Big changes are coming to the desktops of Defense Department and military employees.
DoD Chief Information Officer Terry Halvorsen has directed a rapid transition to the Windows 10 operating system starting January 2016, according to a memo he signed last month.
The memo applies to all DoD information systems currently using any Microsoft operating system. The department’s goal is to complete deployment of Windows 10 by January 2017.
“What the Department of Defense is looking to do is improve its security stance and to provide for more consistency throughout the agency,” Nigel Hughes, vice president of sales at SteelCloud told Federal News Radio. “This is a major undertaking. There are obviously millions of desktops throughout the Department of Defense. To move everyone to a Windows 10 platform is a significant undertaking, but it brings tremendous benefit to the department.”
Defense Secretary Ash Carter is expected to publish an execution order with details on the release of the Windows 10 secure host baseline, the memo states.
A secure host baseline is a preconfigured and security hardened machine-ready image that contains an organization’s common operating systems and application software, states a factsheet by the National Security Agency.
“This provides administrators with a common core operating picture that makes it easier to identify and isolate anomalies … In addition to reducing security risks, building [a secure host baseline] image lowers the overall cost of managing a network,” the factsheet states.
The Defense Information Systems Agency and the NSA are co-leading a joint secure host baseline working group to prepare a Windows 10 standard desktop framework, the memo states.
The secure host baseline goes beyond the Security Technical Implementation Guides (STIGs), which are configuration standards for DoD systems.
Each DoD desktop must be in compliance, which would require participation from the military branches, Defense agencies and the systems integrators, Hughes said.
Hughes said there is opportunity for companies to provide assistance to the department in the transition to the new operating system.
“Of course it’s not just Windows, it’s the various applications that each of those desktops support and they too have to be locked down in compliance with the STIG and sometimes there is a disconnect; the app conflicts with the STIG standard or the STIG standard conflicts with the app,” Hughes said.
That is where DoD will need the advice of software vendors.
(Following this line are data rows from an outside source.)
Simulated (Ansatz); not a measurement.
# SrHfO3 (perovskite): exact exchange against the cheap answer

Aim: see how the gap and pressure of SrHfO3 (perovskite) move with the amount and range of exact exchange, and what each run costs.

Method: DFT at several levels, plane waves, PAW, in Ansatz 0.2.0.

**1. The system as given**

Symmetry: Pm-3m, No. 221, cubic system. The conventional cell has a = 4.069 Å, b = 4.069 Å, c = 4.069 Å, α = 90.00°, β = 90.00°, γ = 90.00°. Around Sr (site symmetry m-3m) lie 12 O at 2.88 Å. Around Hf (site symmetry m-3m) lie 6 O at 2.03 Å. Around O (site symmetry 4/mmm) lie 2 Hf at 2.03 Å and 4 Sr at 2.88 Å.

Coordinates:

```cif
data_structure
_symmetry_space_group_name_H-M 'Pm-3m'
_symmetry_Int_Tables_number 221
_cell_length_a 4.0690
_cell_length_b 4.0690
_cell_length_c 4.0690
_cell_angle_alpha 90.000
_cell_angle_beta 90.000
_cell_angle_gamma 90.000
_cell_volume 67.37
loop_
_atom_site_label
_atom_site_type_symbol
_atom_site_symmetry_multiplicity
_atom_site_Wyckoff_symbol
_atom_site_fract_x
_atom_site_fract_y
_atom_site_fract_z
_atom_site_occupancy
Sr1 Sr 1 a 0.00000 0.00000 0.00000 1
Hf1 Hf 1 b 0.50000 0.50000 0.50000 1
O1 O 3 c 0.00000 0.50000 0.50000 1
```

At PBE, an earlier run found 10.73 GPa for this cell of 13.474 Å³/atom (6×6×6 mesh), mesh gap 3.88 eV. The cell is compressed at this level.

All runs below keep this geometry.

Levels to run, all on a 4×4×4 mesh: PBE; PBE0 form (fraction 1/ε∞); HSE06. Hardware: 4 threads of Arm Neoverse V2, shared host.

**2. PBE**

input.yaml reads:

DoD is currently working with a jumble of different operating systems from Windows 7 and 8 all the way down to Windows XP, which was first released in 2001.
“There’s a lot of aging desktops in and around the department that will all benefit from being able to move to the state-of-the-art [operating system],” Hughes said. “That will provide for much more communications consistency, reliability and security. If everybody has the same security platform I think it’s going to make tremendous benefit to the department.”
A Microsoft spokesperson said the company would have more details soon, but did not provide any further information except to confirm that the memo was released.